Anatoli Yevgenyevich Karpov (Анато́лий Евге́ньевич Ка́рпов) (born May 23, 1951) is a Russian chess grandmaster and former World Champion. He is the most successful tournament player of all time, and as of July 2005 he has 161 first-place finishes to his credit. From 1978 to 1998 he played in every FIDE World Championship match. His overall professional record is 1,118 wins, 287 losses, and 1,480 draws in 3,163 games. His peak ELO rating is 2780.
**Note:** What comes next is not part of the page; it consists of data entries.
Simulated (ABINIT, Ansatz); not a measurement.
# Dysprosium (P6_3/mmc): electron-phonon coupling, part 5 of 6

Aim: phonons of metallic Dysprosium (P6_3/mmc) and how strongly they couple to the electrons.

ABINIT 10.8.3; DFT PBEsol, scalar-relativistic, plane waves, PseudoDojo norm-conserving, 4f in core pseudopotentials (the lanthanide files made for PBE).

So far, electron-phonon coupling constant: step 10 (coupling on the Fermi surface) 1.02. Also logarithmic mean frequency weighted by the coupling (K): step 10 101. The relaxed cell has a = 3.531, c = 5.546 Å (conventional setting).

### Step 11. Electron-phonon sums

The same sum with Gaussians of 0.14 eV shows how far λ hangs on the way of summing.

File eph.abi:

Karpov was born on May 23, 1951 in Zlatoust in the former Soviet Union and learned to play chess at the age of 4. At age 12 he was accepted into Mikhail Botvinnik's prestigious chess school. Ironically, Botvinnik had this to say about a young Karpov: "The boy doesn't have a clue about chess, and there's no future at all for him in this profession." Karpov proved him wrong by becoming the youngest Soviet National Master in history at 15, and won in his first international chess tournament several months later. In 1967 he took 5th in the Soviet Junior Chess Championship and won the European Junior Chess Championship later that same year. In 1969 he became the first Soviet player since Boris Spassky (1955) to win the World Junior Chess Championship with a score of 10 out of 11. Soon afterwards he tied for 4th place at an international tournament in Caracas, Venezuela and became a Grandmaster.

The 1970s showed a major improvement in his game. His ELO rating shot up from 2540 in 1971 to 2660 in 1973, when he came in 2nd in the USSR Chess Championship and placed first in the Leningrad Interzonal Tournament. The latter qualified him for the 1974 Candidates cycle, which determined who was allowed to challenge the reigning World Champion, Bobby Fischer.

Karpov beat Lev Polugaevsky by +3=5 in the first Candidates match to face former World Champion Boris Spassky in the next round. Karpov was on record saying that he believed Spassky would easily beat him and win the Candidates cycle to face Fischer, and that he (Karpov) would win the following Candidates cycle in 1977.

Most expected the Spassky-Karpov match to be a one-sided rout by the ex-champ Spassky. Although Spassky won the first game as black in good style, tenacious and aggressive play from Karpov secured him a win +4-1=6. Karpov was certainly not hurt by the fact that Spassky's chief opening analyst, 1955 Soviet Champion Efim Geller, defected to Karpov's side several months before the match.

The Candidates final was against fellow Russian Viktor Korchnoi, a notable fighting player. Intense games were fought, including one "opening laboratory" win against the Sicilian Dragon. Karpov went 3–0 up but tired towards the end and allowed Korchnoi two wins, but Karpov prevailed +3-2=19. Thus he won the right to challenge Fischer for the World Championship.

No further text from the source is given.